In this demo, students watch as a reaction between baking soda and vinegar produces carbon dioxide, which then causes lit candles to extinguish. They answer a series of questions about the densities of the two gases to explain their observations.
By the end of this lesson, students should be able to
- explain that carbon dioxide has a higher density than air.
- explain their observations using the concept of density.
This lesson supports students’ understanding of
Teacher Preparation: 10 minutes
Lesson: 20 minutes
- 20-gallon fish tank
- 4 candles of different heights
- 500-mL plastic beaker
- Always use caution around open flames. Keep flames away from flammable substances.
- Always wear safety goggles when handling chemicals in the lab.

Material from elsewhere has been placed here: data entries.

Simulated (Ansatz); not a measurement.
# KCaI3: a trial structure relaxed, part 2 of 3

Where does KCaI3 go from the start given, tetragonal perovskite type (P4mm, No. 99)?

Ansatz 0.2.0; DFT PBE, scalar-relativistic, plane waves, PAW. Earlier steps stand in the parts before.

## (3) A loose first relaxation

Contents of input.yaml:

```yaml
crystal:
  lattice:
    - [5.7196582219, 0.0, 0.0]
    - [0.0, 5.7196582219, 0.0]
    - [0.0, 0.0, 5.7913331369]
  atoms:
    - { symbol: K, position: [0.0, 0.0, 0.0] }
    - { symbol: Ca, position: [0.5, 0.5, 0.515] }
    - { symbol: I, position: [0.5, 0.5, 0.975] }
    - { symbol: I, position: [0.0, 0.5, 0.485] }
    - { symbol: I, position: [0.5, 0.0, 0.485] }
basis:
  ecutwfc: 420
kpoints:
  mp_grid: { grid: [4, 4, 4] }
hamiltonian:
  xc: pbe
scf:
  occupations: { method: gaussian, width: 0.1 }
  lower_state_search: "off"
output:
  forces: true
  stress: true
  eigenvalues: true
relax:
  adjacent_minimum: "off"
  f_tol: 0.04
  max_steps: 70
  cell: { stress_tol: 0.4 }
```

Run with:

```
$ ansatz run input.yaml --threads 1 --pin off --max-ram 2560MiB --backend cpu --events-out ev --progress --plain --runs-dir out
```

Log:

- Vinegar vapors can be irritating. Work in a well-ventilated area. In the event of eye contact, flush with water. The concentration of acetic acid in this experiment does not present any significant hazards.
- Watch time carefully during this demonstration–over time the carbon dioxide will escape from the tank and the later steps of the demonstration will not work properly.
- Place a 20-gallon fish tank at the front of the classroom. Line 3 candles (of varying heights) along the front inside of the tank. Place one candle on the outside of the tank.
As you are doing this, begin a discussion with the students about making good observations and safe handling of all chemicals.
- Light all candles. Spread baking soda on the floor of the tank.
Ask the students what they know about baking soda. Encourage discussion about chemical properties and the chemical formula for baking soda.
- Slowly pour 600 mL of vinegar into the tank to cover the baking soda.
What do you know about vinegar?
Is a chemical reaction taking place? How do you know?
- Write the chemical equation on the board so that the students know what reaction is taking place. [NaHCO3 + HC2H3O2 → NaC2H3O2 + H2O + CO2]
Note that one of the products of this chemical reaction is carbon dioxide.
Which has a higher density – CO2 or air?
- Have the students make observations (the candles go out sequentially short to tall and there will be fizzing which indicates a reaction has taken place).
Why do you think the candles went out at different times? [Because CO2 is building up at the bottom of the tank, replacing the oxygen required for combustion.]
What is making them go out? What is required in order for a candle to continue burning? [Oxygen and a fuel (the candle) are required for the combustion reaction to take place. Since CO2 has a higher density than oxygen, it builds up in the bottom of the tank, replacing the oxygen.]
It is time for the “magic” to happen.
- With a 500-mL plastic beaker slowly scoop out some gas from the back of the fish tank. Cover the beaker with your hand and transfer the gas outside of the tank and slowly pour it onto the outside candle (it will extinguish). If the students think it is a coincidence, relight the candle and do it again.
Ask the students why the flame went out. [Because CO2 is replacing the oxygen]
Why did the CO2 stay in the tank? [Because CO2 has a higher density than air, so it got “trapped” at the bottom of the fish tank.]
- Get a good bubble solution and blow a bubble into the tank. It will bounce off the interface between the gases in the tank illustrating that CO2 has a higher density than air.
What was the bubble bouncing off of? [CO2]
- [Optional] Give the students an article about Lake Nyos (disaster in the 80’s) in Camaroon where 1,200 people died because a CO2 cloud settled on their village.